Album of the Day: Lee Bains III & The Glory Fires, “Youth Detention​ ​(​Nail My Feet Down To The Southside Of Town)”
By Jonathan Bernstein · July 12, 2017 Merch for this release:
2 x Vinyl LP, Compact Disc (CD)

With his band the Glory Fires, Lee Bains III has spent the better part of the past decade confronting Southern stereotypes. In their familiar-to-some blend of classic rock, hardcore, melodic punk, and rootsy country-grunge, Lee Bains III and the Glory Fires insists on a version of Southern rock that interrogates its region’s history while explicitly fighting for Southern progress.

With its sprawling 17-song tracklist, Youth Detention (Nail My Feet to the Southside of Town) finds Bains zeroing in his focus as a songwriter. The album is primarily an expansive, multi-angled exploration of the way in which Bains’s hometown of Birmingham socializes its children along racial and class lines.

Songs like “Black & White Boys” and “Good Old Boy” are fierce polemics that jolt the band’s message into sharp clarity, while the album centerpiece triplet of “I Heard God!,” “Crooked Letters,” and “I Can Change!,” complete with a sample of children chanting and audio snippets of protester rallying calls, show off the band’s London Calling-level ambition.

Bains is a bookish songwriter whose intersectional Southern-punk has always been interested in the colliding worlds of religion, history, gender, and identity. With Youth Detention, he’s made his most thoroughly urgent album, one that concerns itself with the problems of the here and now more thoroughly, and convincingly, than any of his previous work, which tended to be more historically-minded.

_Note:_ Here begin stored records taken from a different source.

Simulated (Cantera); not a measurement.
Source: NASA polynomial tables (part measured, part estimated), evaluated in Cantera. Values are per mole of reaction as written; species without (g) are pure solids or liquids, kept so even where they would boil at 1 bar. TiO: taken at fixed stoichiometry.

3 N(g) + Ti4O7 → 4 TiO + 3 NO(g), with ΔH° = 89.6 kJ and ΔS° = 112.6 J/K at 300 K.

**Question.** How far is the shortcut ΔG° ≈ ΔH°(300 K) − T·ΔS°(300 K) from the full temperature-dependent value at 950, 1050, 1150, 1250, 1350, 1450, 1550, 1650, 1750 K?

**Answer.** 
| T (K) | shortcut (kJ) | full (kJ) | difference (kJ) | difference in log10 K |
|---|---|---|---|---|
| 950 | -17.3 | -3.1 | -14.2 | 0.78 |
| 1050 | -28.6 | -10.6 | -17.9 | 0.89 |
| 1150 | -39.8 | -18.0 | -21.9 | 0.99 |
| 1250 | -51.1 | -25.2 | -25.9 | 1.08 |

But for all his scholarly leanings, Bains is an unpretentious, pop-loving, rock ‘n’ roller keen on physical detail as a songwriter and sympathetic to the occasional anthemic chorus (“Whitewash,” “Nail My Feet Down To the Southside of Town”). On Youth Detention, which blends the band’s heady conceptualizing with a sturdy batch of solemn sing-alongs, Lee Bains III and the Glory Fires have finally made an album worthy of the group’s outsized ambition.